Day & Night
These photographs reflect my interest in abstraction and particularly, the abstracted landscape. In these “Day” photographs, wanted to push the edge of whiteness and blur. I also wanted to capture fields of color. In the “Night” photographs, I wanted to go back to darkness and apply what I learned by taking pictures during the day.
My previous series, “Speed of Light” (2005), “Boring” (2006), and “More Speed of Light” (2008), were all largely shot at night. In May 2007, during a car trip to a wedding in Virginia, I found myself, as I usually do on long car rides, taking photographs as we sped down the road. Wanting to recreate the same blurry, abstract effect during the day time, I began exploring over exposure and unfocusing. Over the past few months, I refined this approach and the seven “Day” photographs show a range of work.
There’s a way where there’s a will
You know I got no need for stairs
Step out on the window sill
Fall with me into the air
Daytime bores me. People are working. Because I am a night person, I tend to sleep away most of the morning. I wake up a lunch time. I work a little. I eat lunch. I wait for one of my lovers to come home or get out of class. Day is a time for waiting.

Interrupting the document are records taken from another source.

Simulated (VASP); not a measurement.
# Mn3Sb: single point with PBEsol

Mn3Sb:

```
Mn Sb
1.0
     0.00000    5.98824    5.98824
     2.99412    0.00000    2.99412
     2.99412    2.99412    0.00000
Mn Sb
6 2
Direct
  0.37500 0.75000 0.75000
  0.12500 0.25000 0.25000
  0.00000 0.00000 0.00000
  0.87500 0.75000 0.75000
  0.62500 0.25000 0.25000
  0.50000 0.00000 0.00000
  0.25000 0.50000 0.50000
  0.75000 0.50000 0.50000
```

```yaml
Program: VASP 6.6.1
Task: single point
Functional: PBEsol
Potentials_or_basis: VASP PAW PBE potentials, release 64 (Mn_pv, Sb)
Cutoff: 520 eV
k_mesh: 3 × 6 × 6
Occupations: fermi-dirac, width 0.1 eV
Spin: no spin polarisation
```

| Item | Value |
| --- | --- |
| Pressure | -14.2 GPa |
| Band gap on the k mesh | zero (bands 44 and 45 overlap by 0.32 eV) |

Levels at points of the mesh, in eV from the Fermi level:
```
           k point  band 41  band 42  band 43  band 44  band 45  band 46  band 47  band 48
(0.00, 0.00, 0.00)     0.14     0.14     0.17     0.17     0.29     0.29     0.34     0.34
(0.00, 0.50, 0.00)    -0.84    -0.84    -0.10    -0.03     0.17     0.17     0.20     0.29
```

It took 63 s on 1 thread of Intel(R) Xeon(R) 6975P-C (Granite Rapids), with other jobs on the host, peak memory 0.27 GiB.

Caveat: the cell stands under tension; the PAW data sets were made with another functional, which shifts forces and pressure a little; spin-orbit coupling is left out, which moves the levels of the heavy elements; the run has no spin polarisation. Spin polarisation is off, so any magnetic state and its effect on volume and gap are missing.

I tend to take photographs during the day when I find myself awake and out and bored: at a BBQ with friends, in the car on a road trip, and even, ironically, at a daytime rave that takes place on Sundays during the summer in Montreal. I take pictures to fill the time, to busy myself till night comes and I feel awake and alive again.
I don’t understand people who wake up early in the morning to take the day. There is no romance in the morning, no sense of urgency, no risk. There is no light when everything is light.
So, here we go, hold on tight and don’t let go
I won’t ever let you fall
I love the night, flying o’er these city lights
But I love you most of all
I love the night. I love how darkness soothes the city to quiet. People disappear and I am alone, uninhibited, and free to roam.
I also like to shoot at night. It is easier to add light than to take it away. Light itself becomes a subject, the actor in the photographs. Colors become moody. Things look better at night. Darkness has a way of obscuring the dark and dingy. I would rather walk down an alley and see stacks of smashed cardboard and piles of black garbage bags than seen perfectly manicured sidewalks bursting with potted flowers.
The night promises sex and mystery and danger. We give ourselves permission to do things in the dark we would not during daylight hours. At night, we hold our lovers a little tighter. At night, we dream.